Camille Paglia. Photo: Michael Lionstar/Quillette

Despite the wish of some atheists, the religious instinct of human beings is basically ineradicable. When it doesn’t find a direct religious outlet, it will find other outlets, such as politics. By ‘the religious instinct’ I mean the wish to find meaning and purpose in life, something bigger than ourselves, transcendence, a belief in a final, better destination for history.
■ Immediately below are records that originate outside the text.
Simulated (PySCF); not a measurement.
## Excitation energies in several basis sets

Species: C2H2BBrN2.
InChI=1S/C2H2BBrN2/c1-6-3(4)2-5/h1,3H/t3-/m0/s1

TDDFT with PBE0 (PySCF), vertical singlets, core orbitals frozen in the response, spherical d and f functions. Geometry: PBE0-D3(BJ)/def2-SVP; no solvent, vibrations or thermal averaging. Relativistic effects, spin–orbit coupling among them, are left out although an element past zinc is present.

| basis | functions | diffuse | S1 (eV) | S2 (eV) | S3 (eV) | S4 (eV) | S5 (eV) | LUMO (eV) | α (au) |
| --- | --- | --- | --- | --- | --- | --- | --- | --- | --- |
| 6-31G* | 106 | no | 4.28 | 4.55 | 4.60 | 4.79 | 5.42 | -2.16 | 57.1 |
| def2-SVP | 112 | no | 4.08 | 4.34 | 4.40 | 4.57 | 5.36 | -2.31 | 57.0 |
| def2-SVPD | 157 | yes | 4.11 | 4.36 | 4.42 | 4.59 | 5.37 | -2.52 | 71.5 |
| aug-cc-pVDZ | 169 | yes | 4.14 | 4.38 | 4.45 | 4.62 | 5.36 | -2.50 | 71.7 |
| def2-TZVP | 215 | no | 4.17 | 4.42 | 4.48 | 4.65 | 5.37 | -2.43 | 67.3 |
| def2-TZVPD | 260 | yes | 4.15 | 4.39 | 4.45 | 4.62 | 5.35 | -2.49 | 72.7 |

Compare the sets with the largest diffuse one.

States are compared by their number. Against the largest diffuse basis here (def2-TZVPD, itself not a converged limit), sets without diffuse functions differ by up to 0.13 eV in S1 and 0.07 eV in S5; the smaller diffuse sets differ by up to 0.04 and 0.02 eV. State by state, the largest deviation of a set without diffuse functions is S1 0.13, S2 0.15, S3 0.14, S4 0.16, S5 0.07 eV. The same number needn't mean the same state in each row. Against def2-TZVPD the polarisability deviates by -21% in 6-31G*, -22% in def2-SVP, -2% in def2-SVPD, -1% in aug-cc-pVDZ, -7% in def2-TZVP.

This last item is sometimes called ‘eschatology’. Modern liberal, secular politics is extremely eschatological. It firmly believes ‘history’ is going somewhere, to a place that is better than now, and we can either help it on its way, or frustrate it. Those who help it on its way are called ‘progressives’, those who do not, are ‘reactionaries’ or ‘bigots’ and they must be pushed out of the way by just about any means possible, including, in some societies (communist ones, for instance), death.

In any event, Camile Paglia, herself an atheist, makes some of these same points, but better than I can, in a new interview with the website, Quillette.

She is asked the question: “Do you believe that politics and in particular social justice (i.e., anti-racism and feminism) are becoming cults or pseudo-religions? Is politics filling the void left by the receding influence of organised religion?” She responds:

“This has certainly been my view for many years now. I said in the introduction to my art book, Glittering Images (2012), that secular humanism has failed. As an atheist, I have argued that if religion is erased, something must be put in its place. Belief systems are intrinsic to human intelligence and survival. They ‘frame’ the flux of primary experience, which would otherwise flood the mind.

“But politics cannot fill the gap. Society, with which Marxism is obsessed, is only a fragment of the totality of life. As I have written, Marxism has no metaphysics: it cannot even detect, much less comprehend, the enormity of the universe and the operations of nature. Those who invest all of their spiritual energies in politics will reap the whirlwind. The evidence is all around us—the paroxysms of inchoate, infantile rage suffered by those who have turned fallible politicians into saviors and devils, godlike avatars of Good versus Evil. [Italics added].

“My substitute for religion is art, which I have expanded to include all of popular culture. But when art is reduced to politics, as has been programmatically done in academe for 40 years, its spiritual dimension is gone. It is coarsely reductive to claim that value in the history of art is always determined by the power plays of a self-referential social elite. I take Marxist social analysis seriously: Arnold Hauser’s Marxist, multi-volume A Social History of Art (1951) was a major influence on me in graduate school. However, Hauser honored art and never condescended to it. A society that respects neither religion nor art cannot be called a civilization.”

St Augustine expressed the religious instinct best when he said, ‘We are made for you, O Lord, and our hearts are restless till they rest in you’.

Until we come to see this, we will continually look instead for inadequate religion substitutes (including bad versions of religion), because it is simply part of our natures. It has how we are made. But art is certainly a much less dangerous substitute than absolutising politics, which what is happening right now, with self-professed atheists often to the forefront.

David Quinn is a well known Irish journalist who specialises in religious and social affairs. He is director of the Iona Institute, where this article was first published. It is republished here with permisison. 

David Quinn

David Quinn is the Director of the Iona Institute iin Dublin. He is a well known journalist who specialises in religious and social affairs. Currently he has columns in both The Irish Independent and The...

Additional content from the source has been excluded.